The Art of Disruption

"That's why I have said that art is energy. That energy is achieved by disrupting the normative art form, which creates fissures in the form along which the energy travels and along which the audience achieves, accomplishes, perceives it, receives and transforms it... In art, in writing: passion, intelligence, vision, imagination, intuition provide the heat that causes the disruption. New form is revealed." ---From IS by Martin Nakell

On Creativity...

Perhaps the nature of creativity is not vertical but horizontal. Perhaps there are no hierarchies, prescribed orders, or canonical convictions. The tree makes music as beautiful as the snake with its sinusoidal rhythm that sounds as mesmerizing as the storm ripping apart the earth with the cadence of its waves and the pizzicato of rain drops landing on the back of slaves who moan a song as ancient as all the hurt in the world. We are all playing in the field of the gods, creating when the gods are not looking. --The Lesser Violin

The wisdom of my characters.

I wish I had the wisdom of my characters. I wish I could source words out of thin air, I wish I could chew on grass and distil wisdom, I wish I could compose a fragrance and die by it, I wish I could speak like a bird, I wish my body could vibrate and sing eternal songs, I wish I could get naked and offer my robe to the hateful, I wish I could walk the nights and talk to the cats, I wish I could paint the face of everyman.

But no, that is not happening.

Why do we need the novel?

The relationship between a reader and a narrator is as intense and emotionally complex as any relationship between that reader and another human being. The slow accumulation of the soul of the other, a satisfying human need, occurs in the turning of pages and the deciphering of life as rendered by prose. The novel provides an intercourse with selves, albeit imagined, but just as real. And as the contemporary self is being obliterated by the continuous fragmentation of attention and time, we need the novel more than ever.

Egon Schiele

Transcending hate with books

It is not about religion, that is the easy way out. It is not about idiocy, for you would need to be almost mentally retarded. It may be about the very essence of the human condition, a malleable mush, a fertile ground. We are children of our time, of our town, and of our ignorance. So how do we transcend? With books, naturally.

The Library as Paradise

“I have always imagined that Paradise will be a kind of library.” --Jorge Luis Borges

And as I walk through the cities whose people still believe in libraries and bookstores, I feel as if I am walking through Paradise. And for as long as I can, I will suspend my disbelief. I will go on dreaming.

Writing from the unconscious

According to Robert Olen Butler, "the nonartist knows exactly the effect they wish to have on the reader before they write a single word." Of the artist he says: “[T]he artist does not know. She doesn’t know what she knows about the world until she creates the object. For the artist, the writing of a work of art is as much an act of exploration as it is expression, an exploration of images, of moment-to-moment sensual experience. And this exploration comes from the nature of the artistic process.”

Shouldn't we all write that way, from the white center inside?

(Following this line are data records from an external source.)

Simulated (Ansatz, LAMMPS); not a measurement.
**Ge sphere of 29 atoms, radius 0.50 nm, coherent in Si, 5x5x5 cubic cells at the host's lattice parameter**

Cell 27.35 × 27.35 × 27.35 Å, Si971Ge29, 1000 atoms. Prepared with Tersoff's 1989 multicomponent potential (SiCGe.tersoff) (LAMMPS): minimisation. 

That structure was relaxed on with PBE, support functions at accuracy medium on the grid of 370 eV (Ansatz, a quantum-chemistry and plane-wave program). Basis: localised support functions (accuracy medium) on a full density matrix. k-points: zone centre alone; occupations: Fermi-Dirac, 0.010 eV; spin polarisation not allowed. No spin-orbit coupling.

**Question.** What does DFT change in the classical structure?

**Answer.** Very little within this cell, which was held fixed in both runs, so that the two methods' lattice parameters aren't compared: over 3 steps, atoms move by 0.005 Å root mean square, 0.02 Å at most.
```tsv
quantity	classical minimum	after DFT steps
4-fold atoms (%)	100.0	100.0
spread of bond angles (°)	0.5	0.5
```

The state of our literary nation is fractured

According to Ezra Pound, [we live] “in a country in love with amateurs, in a country where the incompetent have such beautiful manners and personalities so fragile and charming that one cannot bear to injure their feelings by the introduction of competent criticism.”

So how, then, do we identify good writing? It is now plain that any debate over who is, or is not, a better writer, or what is, or is not, a more legitimate writing is, for the most part, a surrogate social struggle. The more pertinent questions are what is the community being addressed in the writing, how does the writing participate in the constitution of this audience, and is it effective in doing so. The state of our literary nation is fractured.